To address this issue, Supreme Court Justice Oliver Wendell Holmes, Jr., who wrote the decision, had to adapt patent law doctrine to copyright law. Patent law states that if you make something that only can be used for an illegal purpose, then the creator of the product can also be held responsible. “The example I use in my book is Steve Jobs and Steve Wozniak. Before they created the Apple computer, they sold ‘blue boxes.’ The only thing the boxes could do is trick payphones into making free calls,” says Decherney. “And so if you bought one of their boxes and used it to make a free call, Wozniak and Jobs would have been responsible even though they weren’t present when the call was made.” Similarly, after the 1911 Supreme Court case, for the first time film producers could be held responsible when theaters showed film adaptations for which the producers had not obtained permission from the copyright holders. “It may seem surprising to us, but for over a decade and a half, American filmmakers could adapt works without permission,” says Decherney. “The notion of what is and is not piracy is always shifting.”

“It may seem surprising to us, but for over a decade and a half, American filmmakers could adapt works without permission. The notion of what is amd is not piracy is always shifting.”

Evolving technology, encompassing everything from VCRs to file-sharing services like Napster, has presented a whole new set of challenges to courts, Decherney says. “It is the same question as the Ben-Hur case. Is Sony responsible if people use the VCR in illegal ways? In the end, Sony was not held responsible, because VCRs have many legitimate and socially productive uses.” More recently, peer-to-peer file-sharing services like Grokster, similar to its Napster and Kazaa predecessors, were not so lucky. “The Supreme Court decided in the Grokster case that Grokster was responsible for users’ infringing uses, because Grokster advertised itself as a tool for infringement, for piracy. And so if you’re building a business model based on illegal uses, you could be held liable.”

In addition to addressing copyright and new technology, Decherney has written about the use of the public domain in filmmaking. Navigating the maze of what is and isn’t public domain is a challenge even to film historians. All the early Walt Disney films, for example, were based on public domain stories. “When Disney decided to make his first feature-length animated film, Snow White, it was very expensive,” says Decherney. “One of the reasons he was able to take that kind of risk was that he knew Snow White was a time-tested story that was going to work. Disney built something new on the foundation of something old, something in the public domain.” But even though a story might be in the public domain, a company is able to use copyright law to protect the original elements added in their own versions. When Disney made Oz the Great and Powerful, for example, they had to digitally alter the shade of the Wicked Witch’s green skin and the hairstyle of the Munchkins because those specific aspects were protected by the copyright in the classic 1939 film The Wizard of Oz starring Judy Garland.

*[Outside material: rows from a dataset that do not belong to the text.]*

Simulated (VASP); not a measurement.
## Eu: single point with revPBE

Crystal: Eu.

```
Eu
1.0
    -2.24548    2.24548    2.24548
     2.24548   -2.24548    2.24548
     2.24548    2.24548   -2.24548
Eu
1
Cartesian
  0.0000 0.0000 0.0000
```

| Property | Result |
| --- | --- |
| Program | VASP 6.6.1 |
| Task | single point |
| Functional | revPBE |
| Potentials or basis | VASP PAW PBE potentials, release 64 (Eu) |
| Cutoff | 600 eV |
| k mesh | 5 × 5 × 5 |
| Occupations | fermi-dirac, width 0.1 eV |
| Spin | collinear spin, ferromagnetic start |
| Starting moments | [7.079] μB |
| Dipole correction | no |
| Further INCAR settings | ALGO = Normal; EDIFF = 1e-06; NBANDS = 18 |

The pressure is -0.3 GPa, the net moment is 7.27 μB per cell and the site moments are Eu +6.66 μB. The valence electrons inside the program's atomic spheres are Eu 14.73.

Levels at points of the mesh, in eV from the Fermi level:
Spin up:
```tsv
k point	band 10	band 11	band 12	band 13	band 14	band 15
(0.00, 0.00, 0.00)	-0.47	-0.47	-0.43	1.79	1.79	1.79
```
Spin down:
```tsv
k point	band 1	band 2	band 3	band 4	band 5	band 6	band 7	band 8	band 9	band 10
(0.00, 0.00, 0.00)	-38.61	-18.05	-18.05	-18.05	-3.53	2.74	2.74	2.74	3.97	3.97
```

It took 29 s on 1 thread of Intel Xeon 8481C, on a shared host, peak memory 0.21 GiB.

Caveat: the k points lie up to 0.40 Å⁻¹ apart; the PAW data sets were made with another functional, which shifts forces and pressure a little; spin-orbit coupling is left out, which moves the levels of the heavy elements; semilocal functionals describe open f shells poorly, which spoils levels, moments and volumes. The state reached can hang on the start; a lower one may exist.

Surprisingly, some big franchises buck the trend, like fan favorite Sherlock Holmes, which falls under free use. Decherney, a frequent contributor to Forbes, has written multiple articles detailing the history of copyright surrounding the famous detective. “Sherlock Holmes has a long, complicated history of character protection in the U.S., because he straddles the 1923 line that separates the public domain from copyrighted works,” says Decherney. Holmes, like many classic characters, also spawns fan fiction, now almost a cottage industry for aspiring writers. As the genre becomes ever more popular—including mega-hits like Fifty Shades of Grey, which started as fan fiction of the Twilight series—the subject of re-appropriation of our favorite characters becomes more and more cloudy. Some services are embracing it. “Amazon offshoot Kindle Worlds allows you to create and upload your fan fiction,” Decherney says, “and then they’ll sell it for you and split the revenue between the fan author and the publishers.”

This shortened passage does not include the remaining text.